On the Contrary, Unicorns DO Exist

Sep 25, 2018

succession

Several posts ago, my fearless leader and blogging mentor wrote, Advisors: That 40-Year Old Successor, Like the Unicorn Does Not Exist. That post posited that it’s ridiculous to assume a NextGen advisor will swoop into a mature firm, support the aging client base, take on most of the day-to-day activities and ultimately purchase the book of business. I’m a 36-year-old-millennial, and the notion that an ideal succession plan doesn’t exist for us, well…I disagree.

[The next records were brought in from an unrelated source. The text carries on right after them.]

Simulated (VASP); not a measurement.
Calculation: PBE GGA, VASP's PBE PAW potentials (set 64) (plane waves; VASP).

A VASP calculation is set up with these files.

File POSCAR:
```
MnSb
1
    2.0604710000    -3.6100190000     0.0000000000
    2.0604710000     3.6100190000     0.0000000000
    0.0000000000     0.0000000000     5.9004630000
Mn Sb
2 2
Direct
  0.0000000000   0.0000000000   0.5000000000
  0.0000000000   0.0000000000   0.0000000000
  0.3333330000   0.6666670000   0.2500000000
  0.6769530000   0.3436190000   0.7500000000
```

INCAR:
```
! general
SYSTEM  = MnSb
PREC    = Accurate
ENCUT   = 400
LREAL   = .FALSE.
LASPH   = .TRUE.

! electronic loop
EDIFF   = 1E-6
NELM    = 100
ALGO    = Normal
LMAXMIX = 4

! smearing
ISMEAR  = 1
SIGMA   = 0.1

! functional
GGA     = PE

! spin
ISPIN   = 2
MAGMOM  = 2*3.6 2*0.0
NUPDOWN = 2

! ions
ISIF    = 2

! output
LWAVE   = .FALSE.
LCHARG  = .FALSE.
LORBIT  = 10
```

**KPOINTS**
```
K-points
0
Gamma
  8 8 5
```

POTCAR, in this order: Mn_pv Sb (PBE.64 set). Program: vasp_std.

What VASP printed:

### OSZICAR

The unicorn in the building

So let’s put my rebuttal into perspective: I do agree that the perfect successor is unlikely to walk into your firm today and accept a role as a junior advisor. So if your “plan” is to wait for a mature advisor, with a profitable book of business, willing to pay premium for a buy-out, who then waits until you’re ready to call it a career is an indication that you have a poor succession plan. Where I do challenge John’s perspective is when this succession process begins. The 40-year old advisor may not walk in today, but with a sound development program in place, a 30-year old junior advisor could eventually become the 40-year-old for your succession plan.

I’ll use sports as an analogy: Aaron Rogers – drafted in the first round in 2005 – sat behind Hall of Famer Brett Farve for three years before becoming the starting quarterback for the Green Bay Packers. The Packers’ plan was to take the QB of the future while their current QB was still in his prime. When it was time, Rogers became the starting QB of the Packers and went on to become a Super Bowl winning MVP two years later. If I lost you in that story, here is my point: if you’ve taken the time to build a successful practice, the heart of that success lies in the individuals within the firm. From the most senior advisor to the entry-level intern, they have all bought into the idea that if we follow the process (and believe in it along the way), we can all be successful.

They’re all you’ve got and all you need

Coming back to my thought process on the ideal succession plan, millennials are often viewed as entitled and success seeking in a concentrated amount of time (there are couple of very successful young business owners who might fall into that category.) But typical of the thirty-something advisor is usually an individual who’s been in the game for a while and is very focused on positioning themselves to reach the next level of success, i.e. become a partner, take a larger role within a firm, etc. There are very few not willing to put in the time. One of my really good friends who is a mid-30’s millennial advisor said it best, “It took me awhile to realize that I didn’t have to be my boss to be successful, I just had to be willing to complement him. Over time we’ve realized that we can feed off each other and win opportunities together.” In this scenario, the younger advisor and the veteran advisor are growing together, which naturally results in a more organic transition over time.

Maybe I’m not completely disagreeing with John, and perhaps we’re saying similar things. Having an ideal succession plan will likely come from within your own firm, or a very close talent pool from which you can select, i.e. Financial Planning Association. Perhaps you won’t find a unicorn, but you can certainly create one.